Prior to the layered model, the fluid flow simulation is carried out for the single-layer model. This model consists of only the top layer of the layered one. In this section, the steady-state wetting area is discussed with different wettability (contact angle) and rod gap width. The contact angles simulated are 30 and 90 degrees. The dimensionless gap width $L_{\mathrm{gap}}/L_{\mathrm{h}}$ are 0.282 and 0.423. For reference, a single rod case is also computed as the case of $L_{\mathrm{gap}}/L_{\mathrm{h}}=\infty$.

Figure 6 shows the top view. In the narrower gap case ($L_{\mathrm{gap}}/L_{\mathrm{h}}=0.282$), wetting depends on the rod’s wettability. The lower contact angle (30 degrees) induces the spanwise wetting with long menisci. Since the meniscus length depends on the contact angle, the lower contact angle induces the longer meniscus as long as the liquid bridges at the gap. By the long meniscus at the gap, the liquid can spread quasi-concentrically on the rod array. In contrast, at the higher contact angle case (90 degrees), the wetting becomes longitudinally with short menisci. This is because the short menisci suppress the liquid flow to the next rod, thus the longitudinal liquid transfer becomes dominant.

When the gap becomes wider ($L_{\mathrm{gap}}/L_{\mathrm{h}}=0.423$), the wetting number of rods decreases to the center rod. The meniscus length becomes short regardless of the rod wettability and the longitudinal wetting of the center rod is almost the same. This is because the meniscus can not form between the wide gap due to the falling liquid by gravity, and the longitudinal wetting is restricted by the liquid at the gap.

Next, the wetting area is discussed. Figure 7 shows the dimensionless wetting area. The main dominant factor on the wetting area is the rod gap $L_{\mathrm{gap}}$. The abscissa is determined by the dimensionless rod gap $L_{\mathrm{gap}}/L_{\mathrm{h}}$. The case of $L_{\mathrm{gap}}/L_{\mathrm{h}}=\infty$ is also added in the figure.

It is found that the wetting area decreases proportionally to the threshold value $L_{\mathrm{gap}}/L_{\mathrm{h}}\approx 0.4$ regardless of the contact angle and the wetting pattern. At the threshold rod gap, the number of wetting rods converges to 1 with the liquid between the rods. The wetting area is almost the same as the single rod case. The wetting area is largely affected by the rod gap, rather than that by the rod wettability.

6.2. Fluid Infiltration into the Layered Structure

The liquid wetting into the layered structure is discussed. In this section, the effect of the rod gap width is investigated at the contact angle of 30 degrees since the actual stator coil is lyophilic. Figure 8 shows the steady-state wetting at each layer. The liquid spreads symmetrically on the top array layer, and then that at the gaps falls to the second layer. On the second layer, the liquid spreads longitudinally. The menisci are formed not only between the horizontal rods but also between the lower side of the top layer and the upper side of the second layer. Since the rod array layers are crossed with an angle of 45 degrees, the overall wetting pattern has point symmetry. At each layer, the longitudinal wetting is enhanced more than the single-layer case because the menisci can be additionally formed between layers. These processes are repeated between the second and third layers and the third and fourth ones.

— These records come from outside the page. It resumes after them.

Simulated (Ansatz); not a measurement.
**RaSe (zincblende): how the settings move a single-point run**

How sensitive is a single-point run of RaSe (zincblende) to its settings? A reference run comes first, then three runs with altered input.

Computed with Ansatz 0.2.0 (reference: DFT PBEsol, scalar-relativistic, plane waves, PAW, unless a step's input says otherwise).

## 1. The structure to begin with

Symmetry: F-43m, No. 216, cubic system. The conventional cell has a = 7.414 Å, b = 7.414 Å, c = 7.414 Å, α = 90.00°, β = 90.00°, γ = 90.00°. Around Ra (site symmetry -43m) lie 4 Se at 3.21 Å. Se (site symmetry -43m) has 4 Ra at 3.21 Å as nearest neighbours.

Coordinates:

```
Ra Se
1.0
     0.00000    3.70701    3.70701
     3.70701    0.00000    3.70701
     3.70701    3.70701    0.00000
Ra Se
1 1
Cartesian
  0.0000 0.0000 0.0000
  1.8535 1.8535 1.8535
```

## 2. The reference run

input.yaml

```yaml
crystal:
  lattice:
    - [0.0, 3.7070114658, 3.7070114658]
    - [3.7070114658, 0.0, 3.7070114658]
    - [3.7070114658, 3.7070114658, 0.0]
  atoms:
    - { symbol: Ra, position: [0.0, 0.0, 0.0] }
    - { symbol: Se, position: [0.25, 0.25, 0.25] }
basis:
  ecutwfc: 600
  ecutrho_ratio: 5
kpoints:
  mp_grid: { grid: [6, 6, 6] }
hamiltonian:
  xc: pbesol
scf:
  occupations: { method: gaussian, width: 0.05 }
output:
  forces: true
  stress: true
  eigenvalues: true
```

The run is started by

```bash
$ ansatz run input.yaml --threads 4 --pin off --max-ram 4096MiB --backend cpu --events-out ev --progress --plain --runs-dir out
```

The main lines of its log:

Comparing the top views of different gap widths, the wetting area is generally large for the narrower rod gap, which is the same tendency of the single-layer case. On the other hand, at the top layer, the longitudinal wetting becomes remarkable compared with the single-layer case (Figure 6a). As seen in the figure, the second layer supports the fluid at the bottom side of the top layer, including the meniscus area. The longitudinal wetting area at the reverse side decides the crossing wetting area at the lower layer, thus the wetting area at the lower layer, is enhanced, which is repeated as the fluid goes down.

6.3. Transient Wetting Area of the Layered Structure

To investigate the wetting in detail, the transient wetting area at each layer is shown in Figure 9. The elapsed time is non-dimensionalized by the nozzle diameter and the inlet velocity. The wetting area is normalized by the nozzle diameter. For reference, the case of the single-layer is added therein.

In both gap cases, the wetting on the top layer proceeds at the same pace as the single-layer case at the initial stage. A bit later, the onset of wetting on the second layer occurs before the wetting of the top layer finishes. Since the liquid on the second layer blocks the liquid from falling, the liquid on the top layer continues to spread longitudinally and then attains the constant value. For the second and lower layers, the wetting area becomes much larger than the top layer. This is because the liquid is supplied from the gap of the above layer, which is different from the top layer case from the single nozzle hole.

6.4. Steady-State Wetting Area in Layered Case

The wetting phenomena attain the steady-state except the falling down liquid below the lowest layer. As shown in the prior section, the single-layer case suggests the wetting area is affected mainly by the rod gap. To confirm the tendency for the layered structure, the steady-state wetting area is arranged by the same scheme. Figure 10 shows the plot. The abscissa is composed of $L_{\mathrm{gap}}/L_{\mathrm{h}}$. In the figure, the single-layer cases at various rod gaps are added for reference.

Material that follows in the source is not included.